Wednesday, September 22, 2004

DENNIS ROSS' NEW BOOK

DENNIS ROSS, THE CHIEF U.S. NEGOTIATOR FOR PRESIDENT'S BUSH (41) AND CLINTON HAS WRITTEN A NEW BOOK ON THE MIDDLE EAST PEACE NEGOTIATIONS. ALTHOUGH HE NOT SO NEATLY SIDE STEPS HIS OWN BLAME FOR THE FAILURE THAT WAS THE OSLO PROCESS, HE DOES CORRECTLY POINT ONE OF HIS FINGERS AT ARAFAT:

ARAFAT'S FAULT
In retrospect, Ross admits the cardinal sin of the Clinton administration's attitude toward the accords. He acknowledges that the White House and the State Department did nothing to hold Yasser Arafat and the rest of his merry band of Palestinian Authority henchmen accountable as they used their newfound power. Ross, the supposed arbiter of peace, sanctioned official whitewashes of the P.A. as it built a corrupt dictatorship intent on fomenting hatred of Israel and carrying on a terror war against its existence, rather than fostering peace.

And with the passage of time and the complete collapse of his carefully orchestrated negotiations into the horror of Arafat's blood-spattered intifada, Ross now sees Arafat as the prime obstacle to peace. In interviews and speeches conducted to promote the book, Ross is prepared to concede that Arafat will have to go before peace can arrive.

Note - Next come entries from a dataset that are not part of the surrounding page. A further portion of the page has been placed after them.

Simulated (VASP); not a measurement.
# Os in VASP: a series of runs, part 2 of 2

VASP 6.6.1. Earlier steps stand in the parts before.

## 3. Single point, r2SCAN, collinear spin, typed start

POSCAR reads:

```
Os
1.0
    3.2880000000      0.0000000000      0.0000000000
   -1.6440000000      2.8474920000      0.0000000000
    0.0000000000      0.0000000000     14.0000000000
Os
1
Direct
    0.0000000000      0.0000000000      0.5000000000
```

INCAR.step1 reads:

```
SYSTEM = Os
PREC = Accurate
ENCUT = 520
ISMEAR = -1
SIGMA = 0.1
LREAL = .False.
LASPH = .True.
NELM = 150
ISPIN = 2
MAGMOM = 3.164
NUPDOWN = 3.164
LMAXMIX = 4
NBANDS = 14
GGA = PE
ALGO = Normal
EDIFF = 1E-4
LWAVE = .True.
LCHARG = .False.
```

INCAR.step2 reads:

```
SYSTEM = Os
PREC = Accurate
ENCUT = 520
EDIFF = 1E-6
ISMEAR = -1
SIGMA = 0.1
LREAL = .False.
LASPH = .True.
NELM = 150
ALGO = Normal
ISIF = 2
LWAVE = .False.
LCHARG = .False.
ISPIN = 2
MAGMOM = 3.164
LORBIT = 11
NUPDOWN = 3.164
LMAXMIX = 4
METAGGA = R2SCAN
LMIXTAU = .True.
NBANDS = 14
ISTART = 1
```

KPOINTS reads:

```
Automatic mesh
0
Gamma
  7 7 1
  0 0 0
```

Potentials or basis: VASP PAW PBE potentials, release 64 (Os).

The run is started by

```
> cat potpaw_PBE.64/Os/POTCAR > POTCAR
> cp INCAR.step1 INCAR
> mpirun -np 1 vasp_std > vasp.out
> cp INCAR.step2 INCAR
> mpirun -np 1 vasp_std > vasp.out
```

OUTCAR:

On this point, Ross' book advances the debate on the demise of Oslo. He refutes the claims put forward by Arafat and his apologists that the offer laid on the table by Israel during the July 2000 Camp David summit was of no value. Ross sets forward the extraordinary concessions made by former Israeli Prime Minister Ehud Barak that would have given the Palestinians a viable state with a capital in Jerusalem.

At least on this point, Ross is clear: Arafat rejected peace and statehood, and instead chose war. The peace was there to be had. The problem was, Arafat didn't want it.